It may be the final act in the political theatre for these war-scarred veterans
Amita Shah Amita Shah | 20 Mar, 2019
THEY WOULD RATHER have been “first in a village than second at Rome”, as Julius Caesar said while crossing the Alps. Yet, swinging between state and national politics, aspiring to be kings or kingmakers and playing backstage jigs to stitch up alliances— Lalu Prasad Yadav, Mulayam Singh Yadav and Sharad Pawar are regional patriarchs who have reshaped India’s political roadmap. They flexed their muscle till their bargaining power waned, when the numbers game relegated them to the sidelines. But they had learnt the art of survival in the rough and tumble of politics.
Some common threads ran through them—they all came from humble backgrounds, were active in student politics, fought the Congress and also aligned with it and have ruled the politically heftiest states in the country. Having put their nose to the grindstone to capture their political space in a cutthroat world, these septuagenarians are passing on the legacy, indicating that 2019 may be their last major act in the political theatre. And yet, they may never retire from politics, fighting to protect their turf till their last breath.
While the emergence of Samajwadi Party (SP) and Rashtriya Janata Dal (RJD) leaders Mulayam Singh Yadav and Lalu Prasad Yadav on the political arena was rooted in anti-Congress sentiment, Nationalist Congress Party (NCP) chief Sharad Pawar began his journey in the Congress and split from it, protesting against the Italian-born Sonia Gandhi being projected as a prime ministerial candidate.
There was a time when Lalu Prasad Yadav’s life revolved only around his college, his village and his elder brother’s house near Patna’s airport. A call by the Bihar student leaders to gherao the state Assembly on March 18th, 1974, at a time when Congress ruled the state and country, changed Yadav’s life and Bihar’s politics. As a law student in Patna University, Lalu, a member of the Samajwadi Yuvajan Sabha (SYS) stood for president in the student elections with ABVP’s Sushil Modi and Ravi Shankar Prasad, who were on the same panel as general secretary and assistant general secretary, respectively. They won, given the caste equations that dominates the state’s politics. The Congress and Communist Party of India (CPI) supporters voted for Lalu, a Yadav. That was the first political recognition Lalu received.
“In 1973-74, if someone saw Lalu, that person would not have thought much of him. But he always had a sharp political sense,” recalls veteran journalist Ram Bahadur Rai, who was organising secretary of the ABVP during the 1974 Bihar movement. When Rai met Lalu to invite him for a student leaders’ conference in Delhi when Finance MinisterArun Jaitley was Delhi University Students’ Union president, Lalu asked Rai why he needed to go. When Rai told him he would get an all-India platform as a student leader and political recognition, Lalu was all set to leave for the national capital with his sherwani and pyjamas.

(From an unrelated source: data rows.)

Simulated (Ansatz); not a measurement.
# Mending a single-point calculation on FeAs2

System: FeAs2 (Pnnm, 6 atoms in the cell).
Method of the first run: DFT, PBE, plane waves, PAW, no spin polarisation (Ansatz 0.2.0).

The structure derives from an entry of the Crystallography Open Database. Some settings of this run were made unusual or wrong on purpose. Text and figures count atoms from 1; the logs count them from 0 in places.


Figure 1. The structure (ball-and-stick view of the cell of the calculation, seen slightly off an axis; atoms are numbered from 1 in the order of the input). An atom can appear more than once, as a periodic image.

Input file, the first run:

People laughed at him but he said what came to his mind. It was this uninhibited rustic, blunt and witty style, with a touch of the comic, that later endeared him to the masses. Often a camouflage for his shrewdness, he would also use it to get back at people. Those who have witnessed his interactions with people in his house recall that it was like a durbar where he would sit in his dhoti and vest, facing the entrance with rows of chairs on both sides. He would have a spittoon placed next to him and if he wanted to embarrass someone, he would make that person sit next to it.
Amidst a growing disillusionment with Indira Gandhi’s Congress in the 70s, the Patna University Students’ Union organised a convention inviting student leaders from across Bihar for an anti- Government agitation. Lalu was part of a panel of around 10 student leaders to spearhead it. The plan was that these leaders will hold meetings across the state and appeal to the youth to join the March 18th agitation. He managed to make an impact in north Bihar and played a major role in mobilising students. “At that time he knew very little of Bihar’s geography. But he learnt then how to address people from a dais and what they wanted to hear. He got training in public speaking and politics. It was also a time he learnt political daav paich (manoeuvring),” says Rai. The rivals of Chief Minister Abdul Gafoor from within Congress, who were aspiring for the post, reportedly used Lalu’s shoulders to dethrone him.
As in most major agitations, funds started pouring in. Lalu faced allegations of siphoning off some money, recalls Rai, who was part of the Steering Committee that spearheaded the JP Movement. Around two decades later, the fodder scam cast a shadow on Lalu’s political journey, but signs of his tendency towards financial impropriety had surfaced way back in the 70s. In the 80s, Gafoor, who was then a Union Minister, told Rai that whenever Lalu was accused of taking money, he would call him and, referring to him as “chacha (uncle)”, tell him that he was standing at a particular crossing and that he should get him arrested.
As part of the anti-Congress Janata Parivar, Lalu was elected for the first time to the Lok Sabha in 1977 as its youngest member at 29. A few months later, however, he left to fight the Assembly polls in Bihar, one of the states where a Congress regime was dismissed after the Morarji Desai Government came to power in Delhi. That was the beginning of his foray into state politics. But the breakthrough came after Karpoori Thakur, who was Opposition leader, passed away in 1988.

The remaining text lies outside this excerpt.